The name Camiguin is derived from the native word "Kamagong," a tree of the Ebony family that thrives near Lake Mainit in the Province of Surigao del Norte. The original inhabitants of Camiguin were "Manobos" who migrated from Surigao. Thge old native language in Camiguin is called "Kinamiguin," which is similar to the dialect spoken in Surigao. Camiguin was part of the province of Misamis Oriental from 1946 to 1958. It became a sub-province in 1958 and finally in 1968, a full-pledged province with Mambajao as its provincial capital. Spanish Period
Old Spanish documents indicate that the renowned explorers, Ferdinand Magellan and Miguel Lopez de Legaspi landed in Camiguin in 1521 and 1565, respectively. The first Spanish settlement in what was later to be known as Guinsiliban was established in 1598. Guinsiliban comes from the old Kinamiguin word "guinsilipan" which means "to look out for pirates from a watchtower." An old Spanish watchtower where the Camiguinians kept watch for Moro pirates still stands in Guinsiliban.

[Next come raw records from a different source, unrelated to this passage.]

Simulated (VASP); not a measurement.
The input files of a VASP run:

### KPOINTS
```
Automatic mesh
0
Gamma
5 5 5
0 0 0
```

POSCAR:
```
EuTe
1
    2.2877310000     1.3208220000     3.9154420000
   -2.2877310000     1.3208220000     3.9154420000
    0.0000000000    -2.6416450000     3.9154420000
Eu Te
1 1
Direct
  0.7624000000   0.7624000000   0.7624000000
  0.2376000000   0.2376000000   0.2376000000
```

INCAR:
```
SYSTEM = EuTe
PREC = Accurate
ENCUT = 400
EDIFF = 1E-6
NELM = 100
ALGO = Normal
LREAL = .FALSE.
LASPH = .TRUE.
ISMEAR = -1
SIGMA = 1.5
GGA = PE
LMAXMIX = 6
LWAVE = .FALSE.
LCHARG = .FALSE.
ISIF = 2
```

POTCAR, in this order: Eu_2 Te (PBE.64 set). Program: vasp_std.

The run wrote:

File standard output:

The first major Spanish settlement established in 1679 was called Katagman or Katadman (now known as Catarman). This settlement grew and prospered to what is now Barangay Bonbon. On May 1, 1871, Mt. Vulcan Daan erupted and destroyed the town. A portion of the town sank beneath the sea. After the eruption, the settlement moved to where the Catarman town center is presently located. Today, all the remains of old Catarman are the ruins of the ancient Spanish church, a convent and a bell tower.
Sagay, located south of Catarman, was formally established as a town in 1848. The word Sagay is derived from the name of a poisonous fruit tree that grew in the area. Mambajao, the capital of Camiguin province, became a town in 1855. The name was coined from the Visayan terms "mamahaw," meaning to usher breakfast, and "bajao," which is leftover boiled rice. In the early 1900s, Mambajao prospered to become the busiest port in Northern Mindanao. Mahinog was established as a municipality in 1860. The name Mahinog comes from a Cebuano word meaning "to ripen" or "to become ripe." Although Guinsiliban was the oldest settlement in the island, it was only in 1950 when it became a municipality. Both Mahinog and Guinsiliban were formally governed from Sagay. American Period
In 1901, in the middle of the Spanish-American War (1898-1904), American soldiers landed in Camiguin to assume political control over the island. A group of Camiguinians, armed with bolos and spears, led by Valero Camaro fought for the island's independence from foreign invasion during a short battle in Catarman. Camaro was killed by a bullet on the forehead. He became one of the unsung Camiguin patriots of the early independence movement. In 1903, the first public school in Camiguin was built in Mambajao and in 1904, the first public water system was installed. On June 18, 1942, the Japanese Imperial Army landed in Camiguin and set up a government in Mambajao. The Japanese Army gutted down central Mambajao in reprisal to guerrilla activities there. The remains of some of these buildings still exist today.